I was watching The West Wing last week (new episodes), and realized that Toby's new assistant, the short and annoying blonde with the funny voice, is Kristin Chenoweth, the originator of the role of Glinda, in Wicked. I only realized this when somebody on the show asked her for fashion advice, and she said something very Glinda, such as, "black is this year's pink."
Here's more "education news" from CNN.com: Teachers no longer prefer to use red ink when grading papers, because it sends a message of negativity. They prefer to use purple, which is less harsh on the students' fragile egos.
[Joseph Foriska, principal of Thaddeus Stevens Elementary in Pittsburgh] has instructed his teachers to grade with colors featuring more "pleasant-feeling tones" so that their instructional messages do not come across as derogatory or demeaning.
Three top pen and marker manufacturers -- Bic, Pilot Pen and Sanford, which produces Papermate and Sharpie -- are making more purple pens in response to rising sales.
"The human eye is notoriously fickle and is always searching for something new to look at it," [Leatrice Eiseman, a color specialist with a background in psychology] said. "If you use a color that has long been used in a traditional way, you can lose people's attention, especially if they have a history of a lot of red marks on their papers."

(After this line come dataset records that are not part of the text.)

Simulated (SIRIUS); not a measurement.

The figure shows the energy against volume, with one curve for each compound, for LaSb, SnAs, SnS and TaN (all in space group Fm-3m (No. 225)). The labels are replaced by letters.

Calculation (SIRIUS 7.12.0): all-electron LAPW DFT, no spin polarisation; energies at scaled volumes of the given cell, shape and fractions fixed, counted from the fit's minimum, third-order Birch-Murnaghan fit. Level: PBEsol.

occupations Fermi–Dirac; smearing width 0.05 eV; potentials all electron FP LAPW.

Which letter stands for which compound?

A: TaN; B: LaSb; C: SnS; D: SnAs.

Purple may be rising in popularity, Eiseman said, because teachers know it is a mix of blue and red. As she put it: "You still have that element of the danger aspect -- the red -- but it's kind of subtle, subliminal. It's in the color, rather than being in your face."
"I don't think changing to purple or green will make a huge difference if the teaching doesn't go along with it," [reading and writing specialist Janet] Jones said. "If you're just looking at avoiding the color red, the students might not be as frightened, but they won't be better writers."